Posted on Mar 22, 1996

Jane Sadler's Starlab

Jane Sadler '73 enjoyed the ten years she spent working as a teacher and school principal, but, she says, those jobs don't compare to her current
occupation selling planetariums.

That's right, Sadler sells planetariums.

Well, it's called Starlab, if you want to get technical, and if you or your school system is in the market for your own portable planetarium, Sadler is the person to speak to.

It started seventeen years ago when Sadler's husband, Philip, was teaching at a special education school in Lincoln, Mass. One day he took his class to the Hayden Planetarium in Boston. The students were so taken with
their journey into the galaxy
that they told their teacher they wanted their own planetarium. Little did they know that they were planting a seed in an entrepreneur's brain.

Philip Sadler set out to fulfill his students' request, and nearly two decades later he and his wife have done that and much more. Together, they have brought the planetarium experience to more than 1,000 schools and millions of students throughout the country.

Along the way, their Cambridge-based company, Learning Technologies, Inc., has grown from a two-person operation to a
thirteen member team that has its own manufacturing facility producing between twelve and fourteen Starlab systems every month. Depending on how many projection cylinders are purchased, the Starlab costs between $10,000 and $13,000.

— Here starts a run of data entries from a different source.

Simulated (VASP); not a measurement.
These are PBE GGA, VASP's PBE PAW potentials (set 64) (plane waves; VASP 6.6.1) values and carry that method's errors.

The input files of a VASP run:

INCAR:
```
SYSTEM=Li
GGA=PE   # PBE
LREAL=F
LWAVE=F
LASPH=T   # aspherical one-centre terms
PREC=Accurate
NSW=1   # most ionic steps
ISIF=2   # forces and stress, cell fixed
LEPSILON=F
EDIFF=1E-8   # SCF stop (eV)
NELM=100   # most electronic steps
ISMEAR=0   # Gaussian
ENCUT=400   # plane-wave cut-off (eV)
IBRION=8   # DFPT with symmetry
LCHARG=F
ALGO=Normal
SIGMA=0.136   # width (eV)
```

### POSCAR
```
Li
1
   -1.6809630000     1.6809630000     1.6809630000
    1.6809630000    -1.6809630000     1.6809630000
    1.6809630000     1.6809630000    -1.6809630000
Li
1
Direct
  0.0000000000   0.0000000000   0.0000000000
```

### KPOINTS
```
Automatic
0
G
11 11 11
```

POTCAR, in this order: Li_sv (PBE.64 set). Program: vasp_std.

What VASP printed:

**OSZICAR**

“Astronomy is a subject that excites a lot of people,” Sadler says, “but I have to admit, it was something I was just thrown into. I never would have grasped at it myself.”

She has done a lot more than grasp at it. Since quitting her job as a school principal in suburban Boston twelve years ago, Sadler has dedicated herself full-time to the family business. She runs the company and travels throughout the country pitching the product at trade shows. Her husband, the astronomy buff in the family, now teaches at the Harvard School of Education and works at the university's Center for Astrophysics.

“I was a psychology major at Union, so I never thought I'd be doing this,” she says. “I was
always interested in education, but I just didn't think I'd be involved in it in this way.”

The sales pitch is a simple one. An entire planetarium that can hold thirty students rolls into a forty-pound duffel bag, and the rest of the equipment fits into two small carrying cases. In fact, the entire contraption can fit into the hatchback of a small car. With the help of a fan that comes with the product, in less than ten minutes Starlab inflates into a
twelve foot high circular tent approximately sixteen feet in diameter. The projectors are simple to use and can project about 3,000 stars
across the roof of the dome.

“We've had planetarium directors from some of the best planetariums in the
country try it,” she says. “And they are shocked by how accurate it is. They're skeptical at first, but they end up being amazed by how many stars we can get up there, and how bright they are.”

The Sadlers have also used their Starlab to ride the wave of multicultural education. They have developed several projection cylinders that show how different cultures throughout the world have looked at the stars. The lessons also explore the relationship between mythology and the stars throughout history.

Starlab allows students to become involved in their learning because they can literally reach up and touch the Milky Way, the sun, the planets, and the constellations. “I think the trend in education is going away from lecturing to more interactive, hands-on activities,” Sadler says. “Starlab fits in well with that because it's not just a teacher standing at the front of a room and playing a tape recorder.”

The company also has a built-in expansion mechanism; users throughout the country can develop their own curricula and send their suggestions back to the Sadlers in Cambridge.

“I run into users all over the country who come up to me and ask for my husband's autograph,” she says. “It's really changed the way so many teachers teach. And the number of kids it has touched must be somewhere in the millions.”